Evaluating the performance of broad and narrow search strategies when using machine learning-based software for title/abstract screening
Introduction: A number of machine learning tools have been developed to enhance the efficiency of title/abstract screening in review projects. While guidance articles suggest these tools make broader, high-yield searches more feasible by saving time, the actual performance of sensitive (broad) versus precise (narrow) search strategies in this context remains under explored.
Methods: Using ASReview, an open-source systematic review tool, I evaluated search strategy performance in a sample of completed reviews. For each, one database search was selected and revised to broaden (n = 9) or narrow (n = 1) its scope. Search results were labeled as relevant or irrelevant based on each review’s included articles. These labeled sets were uploaded into ASReview’s simulation module. Performance was assessed using metrics such as time to achieve true recall at 0.95.

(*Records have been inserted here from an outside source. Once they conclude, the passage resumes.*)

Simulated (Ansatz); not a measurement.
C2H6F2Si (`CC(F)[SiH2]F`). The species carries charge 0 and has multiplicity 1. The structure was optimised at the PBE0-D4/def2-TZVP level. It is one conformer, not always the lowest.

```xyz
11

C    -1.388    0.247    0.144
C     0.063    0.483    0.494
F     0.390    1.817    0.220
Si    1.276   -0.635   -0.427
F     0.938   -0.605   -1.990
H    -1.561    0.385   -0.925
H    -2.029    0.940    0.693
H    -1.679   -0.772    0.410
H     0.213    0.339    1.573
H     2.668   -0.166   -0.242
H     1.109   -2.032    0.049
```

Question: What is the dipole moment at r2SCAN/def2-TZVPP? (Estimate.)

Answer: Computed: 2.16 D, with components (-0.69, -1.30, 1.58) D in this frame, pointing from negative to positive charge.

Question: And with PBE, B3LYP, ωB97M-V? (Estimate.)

Results: To reach a true recall of ≥0.95, broader searches increased screening time by 10–875%, with a median increase of 25%. Systematic reviews had a smaller median increase (18%) compared to other review types (374%). At a rate of one record per minute, the added time to reach this level of recall ranged from 0.4 to 35.1 hours (median: 1.8 hours). In two cases, machine learning screening with broader searches took longer than the full manual screening of the narrower result set.
Discussion: These findings suggest efficiencies associated with machine learning tools do not always offset the extra screening time required by broader searches. In this case study, efficiency losses were most notable in non-systematic and non-quantitative reviews.